January 27, 2005
The Vietnam War ended nearly 30 years ago, but the search continues for U.S. soldiers missing in action.
According to the National League of POW/MIA Families, 1,842 Americans are still unaccounted for in Southeast Asia. That number includes 18 from Arizona.
At this point, all are presumed dead. Many have been legally declared dead.
But without evidence to prove otherwise, the missing will stay on the list.
U.S. government agencies and full-time special teams look for missing soldiers, said Ann Mills Griffiths, executive director for the National League of POW/MIA Families in Arlington, Va. She said the remains of more than 700 soldiers on the list have been recovered since the war’s end.
Helen Bates of Mesa still receives calls for and about her son Paul Jennings Bates Jr., an Army captain who disappeared in August 1971 at age 28. Paul’s tour in Vietnam was scheduled to end just a month later with a transfer back to the States. Reports from witnesses left no hope that he survived a fiery plane crash.
In February 1974, Bates and her family held a memorial service for Paul after receiving permission to declare him legally dead. The service coupled with feedback from those who last saw Paul made accepting her son’s fate easier, Bates said.
"Anything is better than not knowing. If they’re gone, they’re gone and there’s nothing you can do about it,’’ she said.
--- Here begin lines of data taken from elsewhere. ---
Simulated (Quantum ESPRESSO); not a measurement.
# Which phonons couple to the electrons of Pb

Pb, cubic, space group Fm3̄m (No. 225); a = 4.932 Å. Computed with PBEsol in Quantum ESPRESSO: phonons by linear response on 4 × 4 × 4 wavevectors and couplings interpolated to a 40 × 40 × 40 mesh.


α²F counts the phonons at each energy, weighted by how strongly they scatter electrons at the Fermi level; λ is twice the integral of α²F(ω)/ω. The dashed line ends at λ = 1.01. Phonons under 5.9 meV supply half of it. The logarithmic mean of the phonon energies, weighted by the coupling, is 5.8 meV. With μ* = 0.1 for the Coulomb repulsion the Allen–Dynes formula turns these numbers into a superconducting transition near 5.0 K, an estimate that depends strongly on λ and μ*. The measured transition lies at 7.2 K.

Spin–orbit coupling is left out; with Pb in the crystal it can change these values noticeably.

Over the years, Bates has answered phone calls from Paul’s military friends asking for pictures, or a crew chief who thought highly of him. Family gatherings keep memories of her first child thriving because everyone loves to talk about him.
"He knew before he went that he wasn’t coming back," Bates said. "I’ll see him again one day. That much I know."
Of others in the East Valley, Lowell S. Powers is the only Scottsdale name on the list of those still unaccounted for in Vietnam. He vanished after a helicopter crash in April 1969, and was legally declared dead in January 1979.